4. 中国知识产权获取方式难以为继。谈到中国，科技智囊集团战略通讯社（Strategic News Service）的马克•安德森指出，中国从其他国家获得知识产权的30年历程将难以为继。还记得针对谷歌（Google）、瞻博网络(Juniper Networks)、摩根士丹利 (MS) (Morgan Stanley)以及 Adobe (ADBE) 的极光攻击行动(the Aurora attack)吗？显然，这仅仅是在安德森最近一次会议上出现的内容，英特尔 (INTC) (Intel) 也是一个目标。请忘记中国的廉价劳动力吧。
5. 美国债务上限问题。最后我们不要忘记还有美国债务上限问题。我知道，这个问题在华盛顿已经成为一个党派之争，尽管我不能理解是出于什么原因维护国家信用评级这一神圣的职责会成为一个党派问题。共和党就这个问题向总统发难显示出他们除了关注自己短期的民意指标之外严重无知。（可悲的是，这种无知与整体上不关注大局投资者何其相似乃尔。不愿退一步思索一下整体的形势难道是人类的本性吗？长官们，债务上限确实不是一个党派问题。）摩根大通固定收益主管马特•赞姆斯四月给美国财长盖特纳写信称，如果我们都放任自流，我们将失去外国投资者，我们长期珍视的零风险评级将面临降级、引发货币市场资金大逃亡、利率上升，最终危及经济。因此，没什么大不了的，真的。让我们回来评价一下福克斯新闻网（Fox News）的原话。那才是真正重要的。
Why did Greece's brush with default seem to catch so many investors off guard? With stocks ping-ponging six ways from Sunday over the past two weeks, you'd think people hadn't seen this coming. Except that they did. Even if the country did default, we should have been ready for it. But the "market"—whoever that is—can't seem to keep more than one thing in its head at once.

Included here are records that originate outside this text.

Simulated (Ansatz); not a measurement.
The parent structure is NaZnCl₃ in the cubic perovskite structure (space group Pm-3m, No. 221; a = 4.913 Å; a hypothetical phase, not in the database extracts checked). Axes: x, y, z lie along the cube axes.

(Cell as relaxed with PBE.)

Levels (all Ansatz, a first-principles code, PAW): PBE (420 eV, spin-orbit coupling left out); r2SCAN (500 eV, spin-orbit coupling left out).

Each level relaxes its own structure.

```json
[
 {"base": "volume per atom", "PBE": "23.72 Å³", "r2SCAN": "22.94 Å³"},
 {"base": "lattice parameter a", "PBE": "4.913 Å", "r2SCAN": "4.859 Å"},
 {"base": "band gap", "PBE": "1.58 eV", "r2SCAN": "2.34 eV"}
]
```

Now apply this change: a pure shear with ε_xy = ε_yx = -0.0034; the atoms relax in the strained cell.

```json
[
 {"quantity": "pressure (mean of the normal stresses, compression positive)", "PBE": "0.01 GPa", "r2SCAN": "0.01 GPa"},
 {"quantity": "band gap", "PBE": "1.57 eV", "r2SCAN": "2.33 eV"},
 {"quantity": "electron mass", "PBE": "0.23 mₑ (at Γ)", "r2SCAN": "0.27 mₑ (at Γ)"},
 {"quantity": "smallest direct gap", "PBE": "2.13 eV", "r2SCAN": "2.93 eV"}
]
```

If Nike (NKE) reports better than expected earnings, it seems to forget about Greece for a day. And then it remembers. Am I the only one who sees the ridiculousness of this tendency? Quarterly reports come and go, but Greece will never repay these debts. So it really doesn't matter if the panicked European heads of state put off their day of reckoning or not. My finance professors always told me the market "priced" things like this in. I don't buy it anymore. I'm starting to think that global investors are clueless.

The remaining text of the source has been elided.